Raw sun: Tsuchiura village

Raw sun: Tsuchiura village

We broke our fast with a bountiful buffet at our elegant hotel. The view from our window lured us into an exquisitely arranged garden, a tiny oasis separating the guests from a divided highway just beyond. The subtle infinity loop design deceived the eye; we wandered it happily, retracing our steps without feeling enclosed.

Our hostess invited us to a barbecue — a birthday barbecue, as it transpired. The man of honor grilled an an extravaganza that you could never find on a restaurant menu: colorful vegetables, bamboo rice, slices of steak and pork, chunks of chicken. Then came out the jumbo king prawns and clamshells the size of my palm.

Mixing English and Japanese, we made the acquaintance of her increasingly impressive family. Her father became the first Christian in his village, after study abroad in Iowa. His mother followed suit; now the entire family worships and serves at a bustling church founded by missionaries in the late 1940s.

To ready our stomachs for the dessert course, our friend conducted us on a tour of her family seat: a tiny village, now in decline with its most youthful occupants aged 80. Beyond the gated homes, rice fields ran away to the mountain slopes. A bamboo forest shaded the village cemetary. They had just harvested the newest sprouts, she told us, to chop into the rice.

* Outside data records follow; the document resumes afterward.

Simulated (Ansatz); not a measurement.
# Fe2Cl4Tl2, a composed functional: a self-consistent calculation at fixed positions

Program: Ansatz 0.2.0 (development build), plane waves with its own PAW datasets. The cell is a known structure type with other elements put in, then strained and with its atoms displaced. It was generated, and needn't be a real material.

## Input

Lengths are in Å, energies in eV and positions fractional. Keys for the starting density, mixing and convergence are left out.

Their family had courted controversy by insisting on Christian burials and weddings in a village under the jurisdiction of a particular Buddhist monastery. Their pastor had negotiated with their neighbors long past midnight, they recalled, and they kept close to their grandmother in the days following for fear of retribution. Undaunted, the father has invited Campus Crusade to his English classes, included evensong on his trips with students to Oxford, and hosted Bible studies in this very village.

It is strawberry season in Japan, so a platter of ruby red berries accompanied a parade of gourmet cakes from the city’s most famous bakery. My sister sampled the chestnut cream, while I exulted in a mango tart. They thanked us for joining their celebration, as if we had done them a favor, then packed us rice balls with pickled plums in case we later felt peckish.

Tomorrow we join this exceptional family for worship at their church. Doubly exciting, the service offers English translation!